It's not too late to grab tickets to one of the feel-good, fun productions of the fall. "The 1940s Radio Hour" at the River Campus opens Wednesday night. Full of big band music, swing dancing, patriotism and old-fashioned sound effects, the show promises to delight, enchant and entertain! Among the musical numbers: "Boogie-Woogie Bugle Boy," "That Old Black Magic," "Blue Moon" and "I'll Be Seeing You."
Set in a hotel lobby during a "live" radio broadcast on Dec. 21, 1942, the show captures the spirit of America during the beginning of World War II.
There's not a bad view in the River Campus Bedell Hall, and seats remain for most performances, which start Wednesday night and continue through Sunday. This is the type of event Cape Girardeau is blessed to have because of the university and its talented students and faculty. And it's the type of event that will keep you laughing throughout the evening, leave you floating with good cheer as you depart — the crowd abuzz around you with the downtown bridge lit with spectacular strings of light — and thinking, what a great place to live!
I'll be there on Saturday night. See you there.
To get your own tickets, call 573-651-2265 or go online to metrotix.com, keyword "radio." Ticket prices are $19 and less.

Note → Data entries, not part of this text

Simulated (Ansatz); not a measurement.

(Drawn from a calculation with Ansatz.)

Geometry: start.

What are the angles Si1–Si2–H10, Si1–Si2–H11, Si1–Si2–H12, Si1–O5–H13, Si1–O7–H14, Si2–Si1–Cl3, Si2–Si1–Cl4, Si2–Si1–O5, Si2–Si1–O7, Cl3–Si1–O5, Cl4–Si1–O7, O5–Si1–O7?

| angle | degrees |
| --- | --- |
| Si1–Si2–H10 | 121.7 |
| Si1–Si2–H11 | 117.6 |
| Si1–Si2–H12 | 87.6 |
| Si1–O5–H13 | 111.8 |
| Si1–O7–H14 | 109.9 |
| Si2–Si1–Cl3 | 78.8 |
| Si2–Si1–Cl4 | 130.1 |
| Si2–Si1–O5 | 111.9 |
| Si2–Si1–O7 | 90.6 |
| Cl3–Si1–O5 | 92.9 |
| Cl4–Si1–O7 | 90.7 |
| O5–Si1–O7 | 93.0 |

Who says there's nothing to do in Cape Girardeau? Besides "The 1940s Radio Hour," upcoming River Campus events include the world-class dance troupe "Battleworks Dance Company," a gala kickoff to the symphony season and ghost stories by the nationally renowned storytellers Dan Keding and Lyn Ford. These performances fall on the heels of the successful River City Music Festival that took place downtown, the colorful and lively children's band the Backyardigans at the Show Me Center, Tunes at Twilight and the River City Players community production of "When the Reaper Calls." Because my wife and I have a 3-year old, we make only a portion of these performances (though I'm blessed to have relatives who love taking our daughter to some of the Show Me Center kids' events). To others, we take daughter Yuliana, and she loves them.
Her favorite events this weekend included Slam-Fest and its energetic crowd — plus nearby swings and slide — and the Music Festival, where she spun like an autumn leaf to the sounds of the early Saturday night bands.
Talking about performances and performers, Paul Newman passed away over the weekend. He was a true inspiration — as much if not more for how he conducted himself away from the movie camera as he acted in front of it. A few years ago, I was part of the first class at Harvard Business School to grapple with a new business case on Paul Newman and his line of food products, "Newman's Own." As happens frequently when a case is first studied at Harvard, the protagonist, in this case, Newman, attends the 90-minute class to listen as the students debate potential business strategies — and to offer comments and answer questions at the end.
It was curious to see Newman, the star, intimidated by the business class setting. And he said so, which made him all the more charming. But answering the questions, it became clear that what drove him more than anything else was simply the desire to have fun, create products people like and do whatever he could to help the charity he founded, the Hole in the Wall Gang, which has grown into the world's largest family of camps serving children with serious illnesses.
Besides his quiet leadership with the Hole in the Wall Gang, Newman was one of those rare celebrities who remained committed to his wife and family and preferred life among friends over the debilitating spotlight of ostentatious fame. He and his wife Joanne Woodward were married 50 years.
His three daughters, Elinor, Melissa and Claire, issued the following statement upon his death: "Paul Newman played many unforgettable roles. But the ones for which he was proudest never had top billing on the marquee. Devoted husband. Loving father. Adoring grandfather. Dedicated philanthropist. ... Always and to the end, Dad was incredibly grateful for his good fortune. In his own words: 'It's been a privilege to be here.' He will be profoundly missed by those whose lives he touched, but he leaves us with extraordinary inspiration to draw upon."
Paul Newman will be missed. He was a man who made a difference — in all walks of his life.